News from the open internet

What the Tech is deterministic vs. probabilistic data?

Illustration by Ollie Catton / The Current

With Google predicting it will sunset third-party cookies roughly by the end of 2024, and regulatory bodies cracking down on consumer privacy, advertisers are on the hunt to replace the stale tracking technology and, at the same time, deliver an improved, privacy-conscious ad experience for consumers. The marketplace is giving advertisers several identity solutions to replace the industry standard, such as Unified ID 2.0, or UID2 and others.

And because nothing is simple in ad tech, the move toward new identifiers is not just about replacing cookies. It’s about leveling the playing field between the open internet and walled gardens.

We know that sentiment is loaded with things to unpack so let’s start with the basics. To understand all of this, it’s probably best to explain the types of data that identifiers lean on in order to work effectively — namely the difference between deterministic and probabilistic data.

Deterministic, what?

Deterministic data is any information you might supply directly to a brand — basically, any account you’ve created to login to a company’s site or app. This data is very specific, such as your name, age, gender, address, email, and phone number — and likely accurate because you’re inputting it yourself.

So, that pet subscription service you signed up for? Or that new summer outfit you bought online? Or that pizza you ordered on Seamless last night? Yep, all examples of ways you may have supplied deterministic data — all by providing your email address at some point in the process, whether it’s by logging in or checking out. Deterministic data is one piece of first-party data, which also includes what brands can glean from actions you’ve taken on a website or app, such as shopping behavior and the number of items you normally keep in your online cart.

Ok. So how is deterministic data used to identify consumers?

With deterministic data, a consumer can be identified when consumer data owned by advertisers (such as an email address supplied when logging in to a website) is matched to publisher inventory that has the same email data associated to it. Sometimes multiple pieces of deterministic data are used to determine a correct match.

I think I’m following. Now what is this probabilistic data you mentioned earlier?

Probabilistic data, also known as contextual or cognitive data, is a puzzle of a bunch of pieces of information used to determine the — you guessed it — probable identity of a consumer. Here, the data might be made up of mobile ad IDs, device attributes, wifi signals, or browser-level data and compared against third-party data sets to associate other likely attributes with the consumer. Overall, wider nets are cast to identify a single individual.

Got it. So, how exactly is probabilistic data used to identify consumers, then?

“Identify” is a loose term with probabilistic data, and that’s because probabilistic data stitches together an image of who a consumer might be based on a few known attributes.

All of the signal data mentioned earlier can ladder up to prescribing identity. Statistical models and algorithms, already found within programmatic marketplaces, can be used by advertisers to filter through probabilistic data to build user profiles and lookalike models. This could mean grouping users into categories like media they are most likely to consume or interests that they gravitate toward (like traveling to beach destinations). Probabilistic data can also be used to create a device graph which can connect different devices to the same user based on patterns in their behavior.

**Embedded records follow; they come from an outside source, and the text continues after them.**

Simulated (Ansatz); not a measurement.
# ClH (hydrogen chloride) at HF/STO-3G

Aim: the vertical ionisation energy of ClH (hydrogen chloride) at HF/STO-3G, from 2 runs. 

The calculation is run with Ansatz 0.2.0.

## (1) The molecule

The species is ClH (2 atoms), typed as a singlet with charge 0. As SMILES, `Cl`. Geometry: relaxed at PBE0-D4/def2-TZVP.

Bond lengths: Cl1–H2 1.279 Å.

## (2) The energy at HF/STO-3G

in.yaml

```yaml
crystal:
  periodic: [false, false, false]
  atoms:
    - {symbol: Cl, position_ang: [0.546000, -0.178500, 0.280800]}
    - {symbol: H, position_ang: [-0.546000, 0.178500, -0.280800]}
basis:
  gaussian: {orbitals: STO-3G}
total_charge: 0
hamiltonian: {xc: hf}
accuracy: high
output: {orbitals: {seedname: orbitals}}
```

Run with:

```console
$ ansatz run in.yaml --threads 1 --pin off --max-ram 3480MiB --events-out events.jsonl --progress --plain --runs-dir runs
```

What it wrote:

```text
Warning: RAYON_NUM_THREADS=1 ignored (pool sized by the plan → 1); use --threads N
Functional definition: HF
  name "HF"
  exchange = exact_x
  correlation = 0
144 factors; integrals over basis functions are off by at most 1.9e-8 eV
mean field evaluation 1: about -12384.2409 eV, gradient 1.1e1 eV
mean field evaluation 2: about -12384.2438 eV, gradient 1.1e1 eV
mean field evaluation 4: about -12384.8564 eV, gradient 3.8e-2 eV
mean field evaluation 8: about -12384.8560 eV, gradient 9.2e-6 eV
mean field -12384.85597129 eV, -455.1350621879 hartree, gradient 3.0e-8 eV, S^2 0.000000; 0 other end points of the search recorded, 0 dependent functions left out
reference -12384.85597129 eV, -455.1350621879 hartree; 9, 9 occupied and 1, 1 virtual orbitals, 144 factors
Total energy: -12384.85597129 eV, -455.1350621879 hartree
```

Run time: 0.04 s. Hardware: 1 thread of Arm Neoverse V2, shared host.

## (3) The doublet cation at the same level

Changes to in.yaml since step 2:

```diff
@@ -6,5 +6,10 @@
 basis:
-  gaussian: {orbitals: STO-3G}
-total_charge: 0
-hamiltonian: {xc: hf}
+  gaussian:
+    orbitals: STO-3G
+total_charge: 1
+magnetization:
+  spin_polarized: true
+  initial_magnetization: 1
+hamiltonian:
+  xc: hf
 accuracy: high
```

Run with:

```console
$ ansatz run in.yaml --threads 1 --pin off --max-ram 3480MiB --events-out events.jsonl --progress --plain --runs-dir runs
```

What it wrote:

And, what exactly does all of this have to do with cookies going away?

Deterministic data is often difficult to come by and even then, it can be mismatched, inaccurate, or if another piece of the data is not available, it can result in low precision and accuracy when it comes to data and targeting.

And with more consumer privacy laws in effect around the world, advertisers have less leeway to collect and use deterministic data for advertising purposes. It’s for this reason, along with ongoing browser updates, that cookies are predicted to go away completely.

Does it all boil down to consumer privacy?

Largely. But it may not be what you think.

The misuse of walled gardens’ deterministic data has been the center of ongoing news cycles (remember the Cambridge Analytica scandal?), but the emphasis of these allegations should be on the alleged misuse of it, not the data itself. The access and use of deterministic data has propelled walled gardens to disproportionately grow their market share.

But deterministic doesn’t mean “bad” and probabilistic doesn’t mean “good” (or vice versa). Deterministic signals are about as precise as it gets, which means it can be used to model higher-quality audiences and achieve greater scale compared to probabilistic signals.

In general, probabilistic data presents a wider swath of individuals. With probabilistic data, advertisers or publishers can approximate identity with multiple data points, even if a user is not logged in or has not supplied specific details like their email address, potentially lowering the risk of privacy issues.

It’s the difference of reaching a larger audience with similarities over pinpointing exact consumers, which can help with overall reach. Both types of data can be used to serve more relevant ads to the end user and are often used in tandem to create more robust data sets for targeting.